I walked outside and stopped as suddenly as if I’d hit a wall. If was absolutely dark. I knew there was a paved road in front of me and a hill immediately beyond the road. Slightly to my left would be the steep metal staircase that led up the hill to the observatory dome. The dome, at least as tall as a ten-story building, was painted a brilliant white and I had expected to see it glowing on top of the hill like some official monument. But I couldn’t see the dome at all, or the hill, or the stairs, or the road, or my hand, even when I held it so close to my eyes I could feel my breath on my palm.
Determined nevertheless to make my way up to the dome, I crept forward step by step, intending to walk straight ahead until I reached the hill, then work to the left slowly until I found the steps. I managed to do that and by the time I had gotten half way up the steps, guiding my way by the handrail, my eyes had become somewhat accustomed to the night and I could see the dome near the head of the stairs, a huge, pale form surrounded by darkness. I climbed the rest of the stairs and, having done that, felt secure enough to pause for a moment before going into the observatory.
It was early September and most of Texas was still suffering through heavy, humid nights. McDonald Observatory, however, sits at the top of Mount Locke, a 6800-foot peak in the Davis Mountains. By now, about 10 p.m., it was turning slightly cold. Arms crossed over my chest, I hugged my jacket closer to me and looked out over the long valley that begins at the foot of the mountain and extends twenty or thirty miles to another range of mountains. There was not a single light anywhere, not even a solitary ranch house or wayward automobile. El Paso, the nearest city, was 160 miles to the northwest; the nearest settlement was Fort Davis, fifteen miles away; but its lights, what there were of them, were hidden behind one of the minor hills that make up the valley floor. This isolation, away from the glare of neon and headlights and streetlamps which can obscure the stars, was one reason this site was chosen for the observatory 43 years ago. Fortunately for the astronomers the country is still as empty and remote as it was
then. The mountain is high enough to be above much of the earth’s atmosphere yet low enough not to be bothered with snow and ice. Also this region has very little rainfall, so that astronomers can count on more than 200 clear nights a year.
I looked up at the sky. City dwellers, of course, always forget how many stars it’s possible to see in the country, but that night the heavens had called out the reserves to put on a special show. The stars were so thick and bright they seemed the natural order of things and the darkness between them the exception. I had recently read that, on the average, stars are 30 trillion miles apart. Thinking about that distance while seeing these thousands and thousands of stars—they were like huge handfuls of tiny dice tossed out on a black felt table—I found myself once again in awe of a concept that astronomy books always dwell on and that always leaves me a little uncomfortable: The Vastness of the Universe.

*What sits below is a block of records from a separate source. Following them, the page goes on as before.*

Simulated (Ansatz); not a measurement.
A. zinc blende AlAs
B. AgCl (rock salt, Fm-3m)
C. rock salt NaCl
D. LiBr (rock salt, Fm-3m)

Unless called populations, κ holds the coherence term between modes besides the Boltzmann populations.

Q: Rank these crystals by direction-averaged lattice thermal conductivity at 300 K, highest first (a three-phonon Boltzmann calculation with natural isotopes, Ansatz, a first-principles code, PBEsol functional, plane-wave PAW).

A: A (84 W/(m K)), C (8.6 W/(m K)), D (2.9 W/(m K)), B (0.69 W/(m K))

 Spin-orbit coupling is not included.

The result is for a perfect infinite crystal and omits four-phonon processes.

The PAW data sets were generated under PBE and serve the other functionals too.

Astronomers peer into that Vastness wondering what it is and how it came to be. The Vastness is, of course, indifferent to all that; but mankind is not. Every major astronomical discovery seems to emphasize our lack of importance in the whole scheme of things. Four hundred years ago Copernicus, Kepler, and Galileo showed that the earth was not at the center of the universe but revolved around the sun. Fifty years ago Harlow Shapley and R. J. Trumpler proved that our solar system is not even at the center of our own galaxy, the Milky Way, but in one of the galaxy’s obscure, dimly lit spiral arms. And there are millions, billions of other galaxies. We are not the title of the universal book, after all, but a footnote on one of its back pages. We do have, however, the ability and the need to decipher at least some of the pages. That deciphering began with ancient stargazers millenniums ago and here at McDonald it is still going on.
Awed now and a little chilly, I walked through the dome’s back door into a well-equipped machine shop. A machinist was cutting a part for an electrical assembly that a group of scientists desperately needed for the telescope upstairs. I pointed to the flashlight standing face down on his workbench and said, “I wish somebody had warned me to bring one of those.”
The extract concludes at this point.